Difference between Electronic and Conventional Contracts | Aasil Singh and Tanisha Agrawal

The importance of electronic contracting has grown immensely with advances in the field of information technology and the increasing popularity of e-commerce. However, what makes an e-contract different from a traditional contract?

The fundamental point of departure is the medium used for the formation of the contract. E-contracts are not contracts having a specific subject matter, such as a contract for sale or a partnership agreement. Any contract which can be lawfully concluded can be an e-contract if it is made over an electronic medium.

According to the Indian Contract Act, 1872, proposals, acceptances, and revocations of proposals and acceptances can be communicated through any act or omission of a party that has the effect of communicating them[1]. Therefore, conventional contracts can be formed by reducing agreements to writing, or simply through words, gestures, or conduct. When these processes occur over an electronic medium, the resultant contract is an e-contract. Arriving at a legally enforceable agreement can involve multiple stages such as negotiating, making an offer, and acceptance.
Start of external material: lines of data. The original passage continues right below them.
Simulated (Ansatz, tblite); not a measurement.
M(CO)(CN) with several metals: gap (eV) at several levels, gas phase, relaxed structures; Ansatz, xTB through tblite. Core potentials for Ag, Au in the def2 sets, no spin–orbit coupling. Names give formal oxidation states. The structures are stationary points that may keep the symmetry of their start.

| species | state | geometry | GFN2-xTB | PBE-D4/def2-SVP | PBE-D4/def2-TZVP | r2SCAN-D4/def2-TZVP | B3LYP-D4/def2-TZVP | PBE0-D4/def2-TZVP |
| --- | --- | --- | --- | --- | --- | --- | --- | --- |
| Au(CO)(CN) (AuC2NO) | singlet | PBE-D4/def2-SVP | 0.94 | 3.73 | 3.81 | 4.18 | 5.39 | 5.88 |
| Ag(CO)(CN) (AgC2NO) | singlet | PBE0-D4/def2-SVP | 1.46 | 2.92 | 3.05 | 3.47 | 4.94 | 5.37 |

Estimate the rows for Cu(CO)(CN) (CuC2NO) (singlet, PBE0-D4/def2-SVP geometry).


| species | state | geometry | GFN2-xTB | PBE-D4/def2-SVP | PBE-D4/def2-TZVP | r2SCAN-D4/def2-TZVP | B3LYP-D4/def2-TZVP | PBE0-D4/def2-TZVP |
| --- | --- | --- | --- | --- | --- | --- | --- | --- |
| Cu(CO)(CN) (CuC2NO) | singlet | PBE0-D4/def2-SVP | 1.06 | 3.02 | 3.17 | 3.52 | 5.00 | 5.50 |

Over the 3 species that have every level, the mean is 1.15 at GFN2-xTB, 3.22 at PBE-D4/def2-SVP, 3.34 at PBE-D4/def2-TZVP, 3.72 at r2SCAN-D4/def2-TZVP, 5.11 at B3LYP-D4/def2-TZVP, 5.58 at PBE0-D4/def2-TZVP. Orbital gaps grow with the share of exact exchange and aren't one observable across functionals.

However, even if only some of these steps happen electronically, the contract will be an e-contract. Not every step in an e-contract needs to be carried out electronically[2]. Even before the internet was widely used, e-contracts were made through modes like telephones, telex, and fax. Now, e-contracts can be made even through e-mails, instant messaging, and by interacting with web browsers.

The Essential Elements of an E-Contract

As an e-contract is just a contract over an electronic medium, all the essentials of a contract apply to e-contracts too. However, issues can arise when rules which have been evolved for conventional contracts are directly applied to e-contracts.

One such issue is determining the time at which an offer or acceptance in an e-contract is deemed to be complete. This will be discussed further on in this chapter. In this section, the general essentials of a contract which have been incorporated into the Indian Contract Act have been briefly described.

According to the Act, a contract is an agreement made by the free consent of parties who are competent to contract, for a lawful consideration and with a lawful object, and has not been expressly declared void by law. [sp1]

Agreement: An agreement refers to a set of promises forming the consideration for each other[3]. An offer and an acceptance are required to reach an agreement. An offer or proposal is made by the offeror, and it signifies his willingness to do or to abstain from doing something, and it seeks to obtain the other party’s assent. When the offeree or person receiving the offer assents to it, the offer is accepted.

Free Consent: Consent, which means that two or more persons agree upon the same thing in the same sense is necessary for forming a contract[4]. However, consent also has to be free, which means that it should not be obtained by coercion, undue influence, fraud, misrepresentation, or mistake[5]. There can be no contract if there is a complete lack of consent on the part of one or both parties. However, if the consent of a party is tainted by coercion, misrepresentation, etc., the contract will be voidable at the option of the party whose consent was not free[6]. This means that the contact will be valid and enforceable unless the aggrieved party chooses to invalidate it[7].

Competency: The parties to a valid contract must be of the age of majority, must be of sound mind, and must not be disqualified from contracting by a law[8]. A person of sound mind is a person who is capable of understanding the contract and making a rational judgement about its effects[9]. Even a person who is usually of unsound mind can make a contract when he is of sound mind[10].

Lawful Consideration and Object: Every contract must include consideration from both the promisor and the promisee, which is any act done by one of the parties at the desire of the other party[11]. Barring a few exceptions, agreements without consideration are void[12]. Consideration need not be adequate, but it must be valuable[13]. Both the consideration and the object must not be forbidden by law, of a nature which would defeat the provisions of law, fraudulent, involve injury to the person or property of another, immoral, or opposed to public policy[14].

Expressly Declared to be Void: Certain kinds of agreements have been expressly declared void by the Indian Contract Act, such as agreements without consideration[15], agreements in restraint of trade[16], marriage[17], or legal proceedings[18], and agreements which are wagers[19]. It is essential for a valid contract to not fall within one of these definitions.

Intention to Create Legal Relations: There can be agreements that contain all of the elements described above but are still unenforceable because the parties did not intend for them to have legal consequences. This is a common law principle, and agreements have been held to be unenforceable due to lack of intent even in commercial arrangements[20]. In Balfour v Balfour[21], the Court observed that there can be agreements that include a lawful promise and consideration, but are not contracts because the parties did not intend for them to be attended by legal consequences.